A Brandon-born scientist behind the famous ecological footprint concept has been given international acclaim — but he would rather see international accountability.
Dr. William Rees from the University of British Columbia and colleague Mathis Wackernagel recently won the prestigious Blue Planet Award for sustainability at the Rio+20 United Nations Conference on Sustainable Development in Brazil.
“It’s a terrific award. It came out of the blue,” Rees said of the C$645,000 prize.
Past recitements include the UN’s special envoy on climate change, former Norwegian prime minister Gro Harlem Brundtland and Canadian activist Maurice Strong.
While Rees is “deeply honoured” by the peer-determined award, which he and Wackernagel received out of 98 nominees from 24 countries, it is bittersweet as a key audience was missing in Brazil.
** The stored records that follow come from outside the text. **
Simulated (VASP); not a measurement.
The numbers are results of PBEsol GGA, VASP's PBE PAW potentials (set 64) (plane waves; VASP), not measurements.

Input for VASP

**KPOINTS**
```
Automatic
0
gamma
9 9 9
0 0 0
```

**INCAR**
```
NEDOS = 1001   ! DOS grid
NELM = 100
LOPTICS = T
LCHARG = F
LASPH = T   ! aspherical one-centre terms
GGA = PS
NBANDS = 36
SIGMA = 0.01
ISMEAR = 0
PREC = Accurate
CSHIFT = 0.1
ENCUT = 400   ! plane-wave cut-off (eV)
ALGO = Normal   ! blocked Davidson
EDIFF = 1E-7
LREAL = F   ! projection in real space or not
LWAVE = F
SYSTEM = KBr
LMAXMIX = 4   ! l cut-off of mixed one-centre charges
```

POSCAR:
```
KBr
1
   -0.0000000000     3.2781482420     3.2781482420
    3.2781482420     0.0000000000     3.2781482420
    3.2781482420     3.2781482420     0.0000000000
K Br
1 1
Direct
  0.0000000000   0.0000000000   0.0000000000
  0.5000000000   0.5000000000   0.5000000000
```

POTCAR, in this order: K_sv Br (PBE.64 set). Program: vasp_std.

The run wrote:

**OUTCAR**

“Our governments still aren’t paying attention,” he said about Rio+20.
“Here is the single most important issue facing our world and major world leaders decline to attend.”
Rees said Canada has “nothing to be proud of” in its current environmental state.
“Canadians are just as responsible for the decline of the ecosphere as everyone else,” he said.
Each year humans consume more biocapacity than the Earth can sustain. And the consumption varies between the countries that can afford the resources and those that can’t.
The premise behind the ecological footprint is the question of how much area is needed to support a population, from a country to a person.
For example, someone driving a gas-guzzler has a larger ecological footprint than one who cycles.
“If Canada imports, we’re depleting another’s resources,” he said. “We shuffle the planet’s capacity, but it doesn’t increase.”
Rees’ concern with the Earth’s sustainability is deeply rooted in his rural Manitoba background.
During the Second World War, Rees’ father was stationed in Carberry. They came to Brandon for his birth and less than a year later moved to Montreal and finally, Toronto. It was during a large meal at his grandparents farm in Ontario, where Rees worked most of his summers, that his global consciousness first manifested.
“It just suddenly hit me, that everything on that plate I had a part in growing,” Rees recalled. He was only 10 years old at the time, but Rees never forgot the feeling that he was “a part of the Earth.”
In the 1970s, Rees became particularly interested in the idea of carrying capacity, the traditional notion of which focuses on how many individuals an area can support.
“How many people could Manitoba support? How many can the farm support?” Rees said.
After presenting what he believed to be a confident paper on the reality of the Earth’s carrying capacity in the early part of his career, Rees was pulled aside by an economist who called the scientist’s argument “completely irrelevant” in the advent of trade and technology.
“Our populations can grow far beyond our carrying capacity,” Rees explained. “So I thought about it for a long time and then flipped the ratio on its head — how much area is needed to support a given individual?”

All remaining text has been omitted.